IP Assets After Death (Part 1)

By Richard Stobbe

Can an inventor be granted a patent posthumously?

The answer is a clear yes, as illustrated by the experience of one well-known inventor: Steve Jobs is named as an inventor on hundreds of U.S. utility and design patents, over 140 of which have been awarded since his death in 2011. The Patent Act provides for a patent to issue after the death of the inventor, and the issued patent rights would be treated  like any other asset of the inventor’s estate.

The Patent Act refers to “legal representatives” of an inventor which includes “heirs, executors, …assigns,… and all other persons claiming through or under applicants for patents and patentees of inventions.”

There are a few important implications here: A patent may be granted posthumously to the personal representatives of the estate of the deceased inventor.
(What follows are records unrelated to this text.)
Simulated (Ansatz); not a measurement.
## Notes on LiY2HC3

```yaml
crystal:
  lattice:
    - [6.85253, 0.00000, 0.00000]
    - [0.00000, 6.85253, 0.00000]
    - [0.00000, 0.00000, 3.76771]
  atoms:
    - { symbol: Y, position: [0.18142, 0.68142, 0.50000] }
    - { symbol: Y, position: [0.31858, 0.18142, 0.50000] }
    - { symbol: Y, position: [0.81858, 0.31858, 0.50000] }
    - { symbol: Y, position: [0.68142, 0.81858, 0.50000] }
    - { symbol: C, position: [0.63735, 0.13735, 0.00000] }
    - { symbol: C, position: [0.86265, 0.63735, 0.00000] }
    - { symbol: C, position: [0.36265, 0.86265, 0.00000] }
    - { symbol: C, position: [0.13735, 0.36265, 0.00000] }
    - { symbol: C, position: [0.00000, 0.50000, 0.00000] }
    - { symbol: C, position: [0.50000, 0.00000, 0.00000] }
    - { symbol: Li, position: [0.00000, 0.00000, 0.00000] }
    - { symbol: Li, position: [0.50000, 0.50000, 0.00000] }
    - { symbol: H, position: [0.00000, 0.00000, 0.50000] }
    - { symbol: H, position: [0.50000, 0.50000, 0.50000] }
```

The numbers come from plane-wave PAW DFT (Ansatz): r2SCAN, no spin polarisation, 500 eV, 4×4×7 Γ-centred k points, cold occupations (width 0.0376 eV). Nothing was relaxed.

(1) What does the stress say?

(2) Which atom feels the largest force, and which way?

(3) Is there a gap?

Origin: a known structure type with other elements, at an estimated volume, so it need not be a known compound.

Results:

This also means that executors of the estate of a deceased inventor are entitled to apply for and be granted a patent under the Act. Employers can also benefit from patent rights granted in the name of a deceased inventor, where those rights have been assigned under contract during the life of the inventor, such as a contract of employment.

The term of the patent rights remain the same: 20 years from the filing date, regardless of the date of death of the inventor.

There are well-established rules on filing protocols in the case of deceased inventors, in both national and international phase applications: make sure you seek experienced counsel when facing this situation.